Submitted to: Western Society of Weed Science Meeting Proceedings
Publication Type: Proceedings
Publication Acceptance Date: 12/1/2003
Publication Date: 9/7/2004
Citation: Boydston, R.A., Peachey, E. 2004. Predicting hairy nightshade berry production in peas and beans based on time of emergence and heat units. Western Society of Weed Science Meeting Proceedings. 57:55.

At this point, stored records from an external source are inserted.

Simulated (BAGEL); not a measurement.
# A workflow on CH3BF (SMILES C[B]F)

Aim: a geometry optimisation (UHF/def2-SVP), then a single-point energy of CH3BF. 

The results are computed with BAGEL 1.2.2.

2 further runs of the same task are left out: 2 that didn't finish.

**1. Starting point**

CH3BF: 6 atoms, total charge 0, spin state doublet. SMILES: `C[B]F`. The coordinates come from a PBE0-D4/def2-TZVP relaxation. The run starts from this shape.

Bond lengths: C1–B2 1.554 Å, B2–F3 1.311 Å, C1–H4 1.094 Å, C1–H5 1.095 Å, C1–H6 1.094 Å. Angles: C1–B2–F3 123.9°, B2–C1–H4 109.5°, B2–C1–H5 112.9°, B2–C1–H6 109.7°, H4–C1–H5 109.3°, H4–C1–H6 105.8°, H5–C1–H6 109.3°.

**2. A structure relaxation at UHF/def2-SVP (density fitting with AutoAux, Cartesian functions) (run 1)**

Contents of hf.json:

Technical Abstract: Hairy nightshade, Solanum sarrachoides, berries are similar in size, density, and color to processed peas and often contaminate peas and green beans reducing quality and increasing processing costs. Processors are able to remove nightshade berries smaller than 5 to 6 mm diameter by sieving. Studies were conducted in 2002 and 2003 at Paterson, WA and in 2003 in Corvallis, OR to determine the effect of hairy nightshade emergence date on potential for nightshade to produce berries larger than 5 to 6 mm diameter. In Washington, hairy nightshade required approximately 621 and 676 GDD base 4.4° C in 2002 and 2003, respectively, from emergence to produce berries 6 mm diameter. Emergence date had little effect on growing degree days (GDD) base 4.4° C required to produce 6 mm diameter berries. Germinable nightshade seed was obtained from berries of all size classes (< 3.5, 3.5 to 4.5, 4.5 to 6, 6 to 7, and > 7 mm diameter) collected at pea harvest. However, hairy nightshade berries in the three smallest size classes averaged only 0.2, .3, and 0.7 germinable seed per berry. In Oregon, hairy nightshade required 659 GDD base 4.4° C from emergence to produce berries 5 mm diameter. Bean planting date from May 7 to June 17, 2003 had little effect on GDD base 4.4 C required for hairy nightshade to flower or to produce 5 mm diameter nightshade berries. Lack of control of hairy nightshade season long did not reduce pea or green bean yield at the weed densities present in these studies. A simple model was developed to assist growers in making decisions for postemergence herbicide applications to prevent nightshade contamination in harvested peas. The model utilizes heat units required to mature peas, grower scouting for nightshade emergence date, and local air temperature data.